My OMMA Panel Today

Today, I moderated a session on behavioral targeting and the strategic and tactical implications for creative. It was an interesting topic that I hadn't seen covered before at other industry conferences, and the panel seemed to come to some interesting conclusions. What it comes down to is this: Advertisers who use behavioral targeting could probably benefit from making sure their creatives know that they're using BT. We explored a few angles, including the notion that the ads won't always appear in context (and often don't at all). We also talked about retargeting and bucketing audiences according to whether they've purchased or abandoned - basic database marketing stuff. A lot of that never gets considered during the creative strategy. At one point, the panel essentially agreed that looking at creative performance vs. individual behavioral buckets would probably lift brand and DR metrics significantly, but that many advertisers hadn't gotten to the point where it was a priority to look at the data that way.

Chris Marrow was there from Tacoda and he enlightened us with respect to a recent Tacoda study that compared and contrasted behavioral targeting and contextual targeting. We also had Scott Howe from DrivePM, who talked a bit about retargeting, among other subjects. Rounding out the panel were two representatives from agencies, John Gray from Enlighten and Michael Hayes from Initiative.

At one point, Hayes claimed that nearly all of his clients were using behavioral targeting to some extent. How far it's come in just a few years...

General OMMA Observations

Some topline observations after observing the conference's general mood and a good deal of the Day One content: 1) There are still plenty of people left over from Dot Com Boom Part One who would like nothing more than to hitch a startup to the latest Internet fad and sell for millions. Not that there's anything wrong with that. Unless you don't have the knowledge or substance to back up what you're saying and promising. If I hear about one more business that has something to do with blogging or "Consumer-Generated Content" without having any idea what the blogging movement is all about, I'm going to have a conniption.

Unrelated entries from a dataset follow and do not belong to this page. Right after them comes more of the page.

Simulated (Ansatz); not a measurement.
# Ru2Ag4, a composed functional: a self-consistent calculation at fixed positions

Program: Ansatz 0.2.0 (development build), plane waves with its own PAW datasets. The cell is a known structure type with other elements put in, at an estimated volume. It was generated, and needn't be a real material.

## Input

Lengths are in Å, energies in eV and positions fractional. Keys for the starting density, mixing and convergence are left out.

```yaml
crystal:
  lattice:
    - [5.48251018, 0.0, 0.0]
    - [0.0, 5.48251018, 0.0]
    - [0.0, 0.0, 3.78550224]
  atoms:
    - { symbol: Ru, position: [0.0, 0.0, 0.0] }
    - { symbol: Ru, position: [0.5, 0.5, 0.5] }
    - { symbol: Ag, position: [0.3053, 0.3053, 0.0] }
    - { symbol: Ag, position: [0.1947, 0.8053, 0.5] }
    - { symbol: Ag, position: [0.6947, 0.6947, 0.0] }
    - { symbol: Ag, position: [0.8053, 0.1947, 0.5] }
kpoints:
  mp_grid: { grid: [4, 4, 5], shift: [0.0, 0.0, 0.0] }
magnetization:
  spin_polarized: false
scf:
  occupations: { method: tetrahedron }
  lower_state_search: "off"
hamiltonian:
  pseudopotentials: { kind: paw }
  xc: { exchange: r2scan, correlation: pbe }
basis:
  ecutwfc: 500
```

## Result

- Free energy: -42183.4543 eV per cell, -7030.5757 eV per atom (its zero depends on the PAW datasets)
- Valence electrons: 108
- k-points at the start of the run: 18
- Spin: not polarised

2) Let's see. How can I say this without it seeming self-serving? Well maybe I'll just say it... I am once again amazed by the number of people at big ad agencies who get credit for ideas originally put forth by individuals or small ad agencies. I can't tell you how many times I saw a quote in a Powerpoint presentation from some high-profile agency exec and thought to myself, "Gee, I think I heard Dave Smith talking about that a year ago," or "I wrote a column about this six months ago." And there's the idea, attributed to someone at Carat or OMD or Publicis or whatever.

3) I can't believe how much the blogging movement, podcasting, and general interactivity is being dissed here. It would be really easy to walk out of here believing that people are still just consumers to marketers - numbers in buckets on a spreadsheet. And that's because people here are citing flawed stats to try to convince us that blogging isn't as big as people say it is, or that few people will ever listen to a podcast, or that it's only a tiny vocal minority that ever expresses their opinions online. They'd also like us to believe that it's okay to fake involvement and engagement with people, that emerging media are simply broadcast playgrounds within which advertisers can broadcast messages until they find a model that "works." This kind of thinking is going to kill us.

4) All that said, there's a lot of enthusiasm in the room.

5) I've been pronouncing the name of that new Publicis agency all wrong. It's "De-NOO," not "DEN-you-oh," like I had been saying it. Whatever.

Sorta, Kinda Liveblogging

There's wifi at the conference, so I might be posting here and there, depending on how long my battery lasts. Geoff Ramsey is giving the opening remarks, discussing where the growth is coming in the ad industry. He just made a joke about where TV's growth is and referenced Clara Peller. No one laughed - I'm convinced it's because no one remembers the old "Where's the Beef?" commercials.

Interesting stat from the ANA - 78% of leading advertisers think they're getting diminishing returns from traditional media.

Today's Panel at OMMA

I'm moderating today's OMMA West panel at 11:30 on the Advertising track - "Creative in Context: The Role of Behavioral Targeting in Creative." My panel includes Chris Marrow from Tacoda, John Gray from Enlighten, Scott Howe from DrivePM and Michael Hayes from Initiative. This ought to be an interesting one. A lot of the excitement over behavioral targeting is wrapped up in the media - how do we define buckets? What are the best methodologies? What kind of response lift can we expect? But few conferences have delved into the implications for the ad creative.

I'll check in later and let you know how it goes.